Jan Tschichold

When talking about typography and graphic design, one cannot ignore the phenomenal, subversive influence of Jan Tschichold. A German book designer, calligrapher, typographer, and artist at heart, Tschichold was one of the most influential 20th-century figures in the field, forever changing the path of graphic design and typography. In 1923, Tschichold presented his works in the Bauhaus exhibition in the Weimar Republic (the name given to the German government from 1918-1933), where he was presented as a Modernist designer. He later joined the Bauhaus movement. His conspicuous recruitment into and support of the movement manifested in his rejection of traditional fonts and symmetrical writing composition, and in embracing sans-serif typefaces and asymmetrical writing styles. His book Die neue Typographie (published in 1928) modernized and revolutionized the field of typography, while still respecting and paying homage to classic graphic design.
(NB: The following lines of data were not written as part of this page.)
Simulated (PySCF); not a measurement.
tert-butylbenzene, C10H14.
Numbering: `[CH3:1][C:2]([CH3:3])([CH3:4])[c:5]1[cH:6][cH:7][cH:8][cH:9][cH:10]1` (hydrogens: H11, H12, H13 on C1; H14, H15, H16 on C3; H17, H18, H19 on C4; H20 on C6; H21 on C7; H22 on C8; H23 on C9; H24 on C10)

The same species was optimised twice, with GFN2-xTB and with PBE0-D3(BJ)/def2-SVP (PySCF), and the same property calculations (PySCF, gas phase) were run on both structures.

Between the years of 1947-1949, Tschichold continuously designed more than 500 book covers for the Penguin Books publication house; in fact, he invented the classic orange Penguin paperback covers that we all know. His designs not only conveyed the essence of the books themselves, but also revolutionized the standard practices relating to the modern usage of typographical fonts. He thought that adherence to the tenets of classical typography were all integral to a book’s endless function. Ever since Penguin published their first paperback, they’ve gone on to create some of the most iconic book covers in the history of graphic design. As their primary book designer, Tschichold was committed to his philosophy of color – orange books were fiction, green was for crime, and blue for biographies. This improved the readability and consistency of a hefty amount of titles in the Penguin books catalogue.

Tschischold also concocted different typefaces and sans-serif font types, which ultimately deemed him a threat to the German culture and the Nazi regime, likely because of the aesthetical power of Nazi propaganda and the belief that different designs and fonts could challenge the regime’s power over the subservient individuals, as well as branding him a communist sympathizer. Hence, the Nazis seized much of his work before he was officially able to leave the country. Eventually he managed to seek refuge in Switzerland, with very little of his own works and inventions in his possession.

That being said, he didn’t let the fascist regime break his spirit, and managed to play a seminal role in the entire trajectory of 20th-century typography and graphic design.